Energy & environment

A new chapter

Critics suggest the deal between EDF and Areva announced in June could turn out to be a poisoned chalice. We ask whether the new joint venture will be able to overcome the challenges ahead.

In June 2015, the French government made a decisive announcement. The nuclear groups Areva and EDF, which are both predominantly state-owned, would be merged to create a new joint venture. The resulting entity, Areva NP, will be controlled by EDF, leapfrogging the state utility to the top of the European nuclear game.

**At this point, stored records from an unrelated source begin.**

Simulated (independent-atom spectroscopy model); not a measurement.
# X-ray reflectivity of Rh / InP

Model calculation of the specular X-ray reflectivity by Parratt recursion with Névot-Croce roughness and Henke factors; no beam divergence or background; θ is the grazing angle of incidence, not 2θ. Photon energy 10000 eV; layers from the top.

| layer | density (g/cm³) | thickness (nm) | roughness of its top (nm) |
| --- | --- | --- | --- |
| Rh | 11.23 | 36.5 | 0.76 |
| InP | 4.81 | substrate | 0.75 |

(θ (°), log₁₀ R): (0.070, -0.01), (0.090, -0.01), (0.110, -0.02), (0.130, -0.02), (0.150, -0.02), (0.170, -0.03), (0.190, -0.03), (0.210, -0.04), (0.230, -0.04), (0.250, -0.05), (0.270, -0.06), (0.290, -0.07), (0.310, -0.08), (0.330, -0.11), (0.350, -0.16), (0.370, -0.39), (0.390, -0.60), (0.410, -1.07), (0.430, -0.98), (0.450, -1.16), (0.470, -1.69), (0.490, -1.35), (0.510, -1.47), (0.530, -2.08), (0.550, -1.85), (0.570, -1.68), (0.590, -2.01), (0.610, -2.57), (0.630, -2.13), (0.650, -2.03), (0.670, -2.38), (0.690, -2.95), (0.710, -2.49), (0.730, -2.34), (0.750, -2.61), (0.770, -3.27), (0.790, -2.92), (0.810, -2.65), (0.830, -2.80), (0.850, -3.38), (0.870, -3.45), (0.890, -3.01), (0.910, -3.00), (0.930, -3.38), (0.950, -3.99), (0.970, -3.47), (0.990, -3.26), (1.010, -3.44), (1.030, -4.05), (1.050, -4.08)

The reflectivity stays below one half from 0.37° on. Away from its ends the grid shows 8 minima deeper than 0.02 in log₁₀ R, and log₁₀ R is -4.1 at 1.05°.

Nuclear fission has long been critical to France’s power sector. One of the few nations in the world to use nuclear as its primary source of energy, the country generates 418,001.4 GWh of electricity from nuclear fission each year, comprising over three quarters of the total electricity mix. And while President Francis Hollande is in favour of a partial nuclear phaseout, hoping to downgrade to 50% of the total by 2025, France remains a poster child for any country looking to reduce its reliance on fossil fuels.

Over the last few years, however, the industry has faced significant difficulties. No new nuclear construction deals have been signed in France since 2007. What is more, since the accident at Fukushima in Japan in 2011, public faith in nuclear safety has been eroded, with activists staging thousands of anti-nuclear protests.

Counting the losses

Despite slumping global demand, Areva does have reactors under construction, including one in Finland and one in Normandy. Once they are launched, these next-gen European Pressurised Reactors (EPRs) will aim to improve safety while enhancing economic competitiveness.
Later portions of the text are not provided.